Matt Schickling, the Wire
Right now, there’s no such thing as a leisurely walk down Huntingdon Pike, but Lower Moreland Township administration put together a plan that could change that.
“It’s very much a draft,” township planner Steve Gabriel said before presenting the streetscape plan for Historic Bethayres last Wednesday.
The main goal is to create a way for residents and visitors to travel throughout the township from Bryn Athyn College to the Bethayres Train Station safely on foot. A secondary goal is beautification, that is, making the areas surrounding the road visually appealing.
“We’re going to emphasize the district as a place to gather at the local level,” Gabriel said. “It will enhance the sense of community between Lower Moreland and the rest of Huntingdon Valley.”
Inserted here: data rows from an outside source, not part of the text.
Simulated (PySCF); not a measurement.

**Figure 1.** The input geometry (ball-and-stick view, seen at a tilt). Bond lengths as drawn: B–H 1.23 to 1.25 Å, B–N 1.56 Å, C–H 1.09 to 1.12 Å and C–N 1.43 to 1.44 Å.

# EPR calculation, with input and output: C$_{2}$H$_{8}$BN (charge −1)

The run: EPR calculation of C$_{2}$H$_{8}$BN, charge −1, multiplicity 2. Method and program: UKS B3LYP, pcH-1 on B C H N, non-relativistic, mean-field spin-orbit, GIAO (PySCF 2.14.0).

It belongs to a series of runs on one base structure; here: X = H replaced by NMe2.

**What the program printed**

As that community develops, planners hope that the township will build some regional appeal as a destination for people to come shop, eat or explore local attractions like the Pennypack Trail.
The plan includes the implementation of new street lights, park benches, bike racks, fences, retaining walls and most importantly, sidewalks. As it currently stands, Huntingdon Pike is a mix of broken, disjointed, narrow or nonexistent sidewalks.
“If I could pick up my building and move it to Chestnut Hill, Ambler, New Hope, Lambertville, I could name a ton of them, I would do it in a heartbeat, but I don’t want to. I’ve been here, I’ve formed relationships,” said Will Bostock, owner of BLue Hair Studio, which is located along the streetscape route. “I feel that with creativity and commitment to getting this done, it could really happen.”
To design the plan, Lower Moreland applied for a grant with the Delaware Valley Regional Planning Commission and secured $20,000. In order to receive grant money for construction, a finalized plan has to be in place. The presentation doubled as an opportunity to get community input for any adjustments.
Only one issue was raised, which is the elimination of parking on Huntingdon Pike by Fetters Mill Road. There, the on-street parking would be eliminated and on one side of the road, the curb would be bumped out six feet so that there could a landscaping buffer between pedestrians and the road. Each driving lane would remain the same width.
Rob DeMartinis, president of the board of commissioners, explained that while the lost parking is inconvenient, there are 400 public parking spaces nearby, which should be more than enough to accommodate the need. Some of the landscaping would also include rain gardens, which would help absorb some of the stormwater, which is a problem in the township.
“This is a concept to show here’s what we think can help to beautify and make a small town out of the historic district,” DeMartinis said. “We want this to be a destination where people can walk or ride a bike to three different historic districts that are pretty incredible and be able to stop and have a cup of coffee, do some shopping and get on a train and head back into the city.”
The plan begins on Buck Road by Academy of the New Church School in Bryn Athyn and continues to the Bethayres Train Station, where a walking path would be made to connect the station to the road. Also on that end will be a gateway sign welcoming visitors, stamped asphalt for visual appeal and perhaps a public art installation.
The overall goal, according to DeMartinis, is not only to connect pedestrians to the Bethayres Station, but eventually to a trail system being developed for Philmont Avenue, through to Valley Center Park, through the wetlands and into Ridgway Park.
Ultimately, the plan presented is conceptual, but it represents a sincere effort to move forward. This project is something that will perhaps take years to complete, and will be done in stages as to avoid completely shutting down Huntingdon Pike.
But with proper funding, as the administration has shown over the last two years with Valley Center Park, Lower Moreland does not waste time making improvements when opportunities like this arise.
“Right now, Huntingdon Pike is an absolute mess,” DeMartinis said. “That’s something that we’re just trying to change. This is one piece, but ultimately we’re trying to make this a small-town community and do something to revitalize local business.”